Utility functions for BLE LTER IM team • bleutils

October 25th 2022

Orientation

bleutils is a collection of R functions for use by the BLE LTER IM team.

Installation

remotes::install_github("BLE-LTER/bleutils")

Usage

Manipulating Core Program data

First, load the example data. cp_data is included with bleutils and is a minimal example of what investigators need to give the IM team before we can proceed.

library(bleutils)
df <- cp_data

Adding standard columns to CP data

add_cp_cols will add columns such as node, lagoon, lat/lon, etc… to a data.frame, provided a column of station codes, e.g. “EWLD1”. Use this to quickly add the required columns to a dataset.

df <- add_cp_cols(df, station_code_col = "station")

Note that this function relies on the stations data.frame packaged with bleutils. The canon copy of this is kept on Box. To check if bleutils has the latest version, use update_cp_stations and point it to where Box is on your local machine. If the Box version differs from what bleutils has, this will update the package version. If this happens, make sure to push the change to GitHub and re-install bleutils wherever it is used.

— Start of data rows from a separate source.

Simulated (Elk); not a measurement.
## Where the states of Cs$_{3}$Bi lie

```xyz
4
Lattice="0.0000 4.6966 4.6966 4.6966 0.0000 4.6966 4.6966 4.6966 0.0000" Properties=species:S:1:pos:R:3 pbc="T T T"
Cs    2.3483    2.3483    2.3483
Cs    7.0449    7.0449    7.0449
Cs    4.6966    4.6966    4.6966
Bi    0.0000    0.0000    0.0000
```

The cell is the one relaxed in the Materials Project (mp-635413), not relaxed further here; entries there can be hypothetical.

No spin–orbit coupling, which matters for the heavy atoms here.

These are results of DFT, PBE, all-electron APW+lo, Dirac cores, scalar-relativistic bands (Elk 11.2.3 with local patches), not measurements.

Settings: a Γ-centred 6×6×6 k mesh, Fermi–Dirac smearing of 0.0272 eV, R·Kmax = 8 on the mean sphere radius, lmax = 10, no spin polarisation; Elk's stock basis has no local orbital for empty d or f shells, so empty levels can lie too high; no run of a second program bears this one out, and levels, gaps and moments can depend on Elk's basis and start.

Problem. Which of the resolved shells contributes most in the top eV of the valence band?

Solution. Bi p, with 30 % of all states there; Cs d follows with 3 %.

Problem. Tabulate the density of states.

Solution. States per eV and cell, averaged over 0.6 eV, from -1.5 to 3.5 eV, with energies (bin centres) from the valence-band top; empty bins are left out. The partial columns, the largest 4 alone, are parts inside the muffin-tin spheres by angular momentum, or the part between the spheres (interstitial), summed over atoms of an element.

update_cp_stations(source_file = "path_goes_here")

Inferring sampling season based on dates

infer_season outputs a vector of categorical season values (under ice/break up/open water) from a vector of date values (column in data.frame). If the date vector is of type chr instead of Date or POSIXct (i.e., datetimes) as in the case of the example data, you will first need to convert the vector.

# Example when dates are chr, without a time portion, e.g., "6/27/2019"
library(lubridate)
df$date_collected = as.Date(parse_date_time(df$date_collected, "mdy"))

# Now infer the season
df$season <- infer_season(df, date_col = "date_collected")

Order data columns

Order columns according to the standard BLE order. Check out the function documentation for the exact order depending on data type (water/sediment/mooring). Columns need to be named exactly as specified, so make sure that’s done before running this function.

# In the example data, date_collected must be renamed to date_time
names(df)[names(df)=="date_collected"] <- "date_time"

# Now order the columns
df <- order_cp_cols(df, type = "water")

Sort data rows

Order data rows according to the standard BLE order. Check out the function documentation for the exact order depending on data type (water/sediment/mooring). Columns need to be named exactly as specified, so make sure that’s done before running this function.

df <- sort_cp_rows(df, type = "water")

Other useful IM tasks

Initializing dataset

init_datapkg creates a directory structure and a templated R script for a new dataset. It will warn you if the dataset ID already exists (based on directory names in base_path) and messages the next available numeric ID.

init_datapkg(base_path = getwd(),
             dataset_id = 9999L,
             dataset_nickname = "test")

Initializing a data processing script

init_script creates an R script and populates it from template. For a new dataset, init_datapkg calls init_script(type = "init") and there’s no further action needed. For updating existing datasets, use the argument type = "update". Note that the file directory must exist before running this function.

init_script(dataset_id = 9999,
            file_dir = file.path(getwd(), "9999_test", "EML_RProject_9999", "2022"), 
            type = "update")

The main difference is that an update script also has code to pull the latest version of the dataset from EDI’s production server, so the new data can be appended to it.

The templates live in inst/ if updates are needed.

Appending units to metadata attribute names

We decided to append abbreviated units at the end of attribute names (see BLE handbook). To facilitate that, wrap calls to MetaEgress::get_meta() in bleutils::append_units. This saves us from having to actually have the units in attribute names in metabase, and makes updates easier.

From this point example commands will not work without being able to connect to an instance of metabase. Feel free to run them if your machine can connect to an instance of metabase though.

metadata <- MetaEgress::get_meta(dbname = "ble_metabase",
                                 dataset_ids = 13, 
                                 user = "insert_or_enter_in_console", 
                                 password = "insert_or_enter_in_console")
metadata <- append_units(metadata)

Renaming attributes to match metadata

rename_attributes renames all columns in a data.frame to what’s in the metadata. The usual assumptions apply: that there are as many columns in data as in metadata, and they are ordered the same way.

df <- rename_attributes(metadata,
                        dataset_id = 13,
                        entity = 1,
                        x = df,
                        append_units = TRUE)

Exporting personnel from metabase to CSV

BLE’s Core Program datasets include a CSV of personnel with the years of data they were involved in. This information is stored in metabase and is specific to BLE. MetaEgress::get_meta() doesn’t query this information, so use:

export_personnel(dataset_ids = 13,
                 file_name = "BLE_LTER_chlorophyll_personnel.csv")